I had big plans this morning to type a quality post while C slept this afternoon. She slept. So did I. It is rare that I sleep during the day. I can probably count the number of day time naps I’ve EVER had on one hand (not counting college naps, those didn’t count). Truly, I’m not a napper. But I had an hour and a half snooze right along with C (and when I say right along with her, I mean at the same time, not the same place, that would never do). I really liked the nap, except for the constant dreaming. What’s with all the dreaming?
Anywho, I feel somewhat more refreshed than I previously did.
But I still don’t have a post. I guess you could call this a post but it’s none too exciting yet. I suppose I was probably just going to write about things like the fact that I am not babysitting full time anymore and I like it. It wasn’t even my decision but I think it might have been one that God made for me. I’m already thanking Him.
And I might have written about the fact that I am going to be doing a moms and tots program at the Town Hall this fall. And they’re going to pay me…just a little but a little is better than none. I think this will be fun and a good chance to get to meet some other moms that I wouldn’t have met randomly. And since C might miss T just a little it could help her find some new friends too. But what will most likely happen more than anything is that we will come down with more colds and flus than any winter previous to this one becuase of all the kids and the toys and the possible contact and the germs. Oh the germs.

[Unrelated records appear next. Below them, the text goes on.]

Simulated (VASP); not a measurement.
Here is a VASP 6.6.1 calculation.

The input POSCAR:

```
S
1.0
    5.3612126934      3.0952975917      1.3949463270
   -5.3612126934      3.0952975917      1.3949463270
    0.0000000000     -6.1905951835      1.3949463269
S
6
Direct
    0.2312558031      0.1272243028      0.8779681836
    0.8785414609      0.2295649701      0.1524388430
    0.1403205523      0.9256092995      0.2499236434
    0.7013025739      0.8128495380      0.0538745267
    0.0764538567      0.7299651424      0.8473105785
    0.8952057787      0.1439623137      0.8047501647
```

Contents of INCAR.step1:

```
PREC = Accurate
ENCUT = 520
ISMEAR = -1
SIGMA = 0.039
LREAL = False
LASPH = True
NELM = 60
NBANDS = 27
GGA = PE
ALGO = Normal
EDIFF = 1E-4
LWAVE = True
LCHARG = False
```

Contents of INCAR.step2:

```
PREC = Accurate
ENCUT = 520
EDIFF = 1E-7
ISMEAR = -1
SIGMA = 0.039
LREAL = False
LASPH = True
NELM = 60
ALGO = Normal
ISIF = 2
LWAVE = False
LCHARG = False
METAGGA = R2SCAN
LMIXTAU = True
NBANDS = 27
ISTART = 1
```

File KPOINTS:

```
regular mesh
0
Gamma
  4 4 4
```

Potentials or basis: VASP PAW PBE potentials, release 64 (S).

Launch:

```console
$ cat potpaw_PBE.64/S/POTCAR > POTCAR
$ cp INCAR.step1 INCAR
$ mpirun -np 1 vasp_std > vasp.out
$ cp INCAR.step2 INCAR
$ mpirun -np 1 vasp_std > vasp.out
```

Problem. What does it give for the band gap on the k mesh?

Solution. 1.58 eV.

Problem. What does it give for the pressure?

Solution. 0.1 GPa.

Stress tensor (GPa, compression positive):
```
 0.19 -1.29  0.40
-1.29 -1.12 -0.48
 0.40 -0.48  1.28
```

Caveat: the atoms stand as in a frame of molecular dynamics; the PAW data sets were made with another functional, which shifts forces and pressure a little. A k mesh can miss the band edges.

I’ll be carrying my Purel hand sanitizer. Oh yes I will.
I probably would have wrote that this is Mike’s last work day before he takes an entire week of vacation! This is big only becuase Mike rarely takes vacation unless it’s to build something and although he’ll be working at finishing some things around here (woohoo!) we are going to do some family things and maybe even go camping for one night. We haven’t taken C camping yet and I’m really curious about how she’s going to handle it. It could be good, it could be bad but it’ll be an adventure and I WILL take pictures.
Then there’s also the topic that one of my bestest friends is moving a good deal across the country tomorrow and maybe I am a little sad. Maybe. But I’m really happy for them so it’s hard to be sad without feeling selfish. I’m just gonna miss her. We have a big history in our five year friendship. Lots of important things have happened to us while we’ve been good friends but I especially love that over the last two years, we have both become the mothers of daughters. It’s just kinda special so get over it. Sheesh. Can’t I be cheesy sometimes? Yes, yes I can. I have a lot of “cheese” in me and I don’t often let it all out.
They’ll be back. Maritimers always come back 🙂
Well, I think C wants to play outside and I need a snack. We’ll be gearing up for the big good-bye party tonight at Shannon’s. We do love a good party but the good-bye part makes it a little bitter sweet.